The second line makes explicit the retries that may be required for this
UDP-based time protocol.  If the first time request takes longer than 10000
microseconds to resolve, or the packets get lost, it instructs ntpclient to
try again 15 seconds later (the minimum retry period mandated by [RFC 4330][]),
and it won't exit until it gets such a suitable response.
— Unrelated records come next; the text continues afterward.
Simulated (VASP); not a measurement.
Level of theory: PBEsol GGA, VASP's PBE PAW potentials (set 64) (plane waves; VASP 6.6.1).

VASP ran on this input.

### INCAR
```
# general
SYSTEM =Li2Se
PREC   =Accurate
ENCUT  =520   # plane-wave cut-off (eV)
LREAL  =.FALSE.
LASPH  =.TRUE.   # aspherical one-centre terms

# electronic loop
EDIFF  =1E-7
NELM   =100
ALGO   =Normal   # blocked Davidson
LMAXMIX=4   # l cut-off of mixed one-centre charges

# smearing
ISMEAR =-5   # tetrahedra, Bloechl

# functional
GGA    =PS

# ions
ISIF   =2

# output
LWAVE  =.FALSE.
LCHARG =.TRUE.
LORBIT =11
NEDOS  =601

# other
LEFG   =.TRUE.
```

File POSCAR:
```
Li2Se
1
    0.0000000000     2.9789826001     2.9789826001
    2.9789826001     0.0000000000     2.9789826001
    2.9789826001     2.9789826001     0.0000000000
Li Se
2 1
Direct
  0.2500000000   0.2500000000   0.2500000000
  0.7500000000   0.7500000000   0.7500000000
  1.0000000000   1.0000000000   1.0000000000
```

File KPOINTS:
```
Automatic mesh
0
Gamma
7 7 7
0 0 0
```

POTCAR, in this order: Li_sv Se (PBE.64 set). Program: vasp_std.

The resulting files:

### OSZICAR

As of 2006, ntpclient can in theory combine the three lines above into one:

    ntpclient -f $NONVOLATILE_MEMORY_VALUE -s -l -i 600 -g 10000 -h $NTPHOST >some_log_file

This can streamline the startup process, since you may be able to avoid
a layer of shell scripting.  On the other hand, it is less tested, and
there is no (current) means to independently set the packet interval for
the set and lock phases.

It's an interesting question how sensitive the boot process should be to
the time set process.  If you have a battery backed hardware clock,
there's not much problem running for a while without a network-accurate
system clock.  In that case you could put both ntpclient commands into a
background script, and the only possible issue is the sudden (but
probably small) warp of the clock at the indefinite time in the boot
sequence when ntpclient gets its acceptable answer.  On the other hand,
some embedded computers have no clue what time it is until the network
responds.  Any files created will be marked Jan 1 1970, and other
application-dependent issues may arise if there is a nonsense time on
the system during later parts of the boot sequence.  Then you may well
want to enforce completion of the first ntpclient before starting your
application.  If this is too drastic for you, and you want a fallback
mode when the time server is dead, add a `-c 5` switch to the end of
that ntpclient command, giving at most 5 retries, if something goes
wrong with the time set.  For that approach to be useful, consider
patching the source to lower the minimum packet send interval from the
[RFC 4330][]-mandated 15 seconds.


[xntpd]: http://www.eecis.udel.edu/~mills/ntp/
[BusyBox]: http://www.busybox.net
[RFC 4330]: http://tools.ietf.org/html/rfc4330